Miscellaneous Jargon

We’ve had lots on bad business jargon in this space, but other fields of endeavour have also been polluting the language.

Surface
This is from the world of technology, a jargon-generator if ever there was one.

As in This AI solution will surface all the relevant case law.

Please, techies, stop calling every product or service a solution for one thing; but also, stop using the verb surface in this way.

Things surface, but one does not generally surface things. Here, it means nothing more than plain old find.

Just say that.

Transparency
Blame NGOs and civil servants for this one, I think.

It was once a vivid metaphor to describe a refreshing new approach to government (or business, or what have you) that has nothing to hide.

It’s tired now (1,579,993 hits on the Government of Canada website!) – and in this new world of big data, we are all probably sceptical of the claim anyway.

Why not say opennesscandour or even honesty?

But perhaps that is the point: things aren’t hidden, exactly, but do they fall somewhere short of complete disclosure?

Wellness
If my hunch about transparency being almost-but-not-quite-honesty is correct, wellness is definitely along the same lines.

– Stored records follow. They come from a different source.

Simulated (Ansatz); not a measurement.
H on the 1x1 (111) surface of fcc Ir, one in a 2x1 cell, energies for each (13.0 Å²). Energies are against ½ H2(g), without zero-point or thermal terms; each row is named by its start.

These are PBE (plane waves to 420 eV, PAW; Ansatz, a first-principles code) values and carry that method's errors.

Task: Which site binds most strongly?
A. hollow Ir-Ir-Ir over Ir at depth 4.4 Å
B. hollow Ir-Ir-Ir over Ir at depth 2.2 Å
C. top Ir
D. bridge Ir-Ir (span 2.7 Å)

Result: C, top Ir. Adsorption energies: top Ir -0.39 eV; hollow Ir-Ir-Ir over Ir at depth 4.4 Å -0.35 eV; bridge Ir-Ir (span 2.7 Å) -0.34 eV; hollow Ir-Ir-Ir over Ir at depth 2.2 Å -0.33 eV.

It isn’t the same as health, with which it is often twinned but thereby juxtaposed: see, for example, https://www.studentlife.utoronto.ca/hwc/contact-us

Promoters of wellness may say the concept is meant to seem wider and more holistic than health (holistic being a New Age sort of word from the 1930s that I don’t much like either).

I suspect the underlying rationale is that wellness is often the domain of the unlicensed; and the standard by which it is assessed is more subjective, more nebulous.

And therefore intended to be less susceptible to litigation?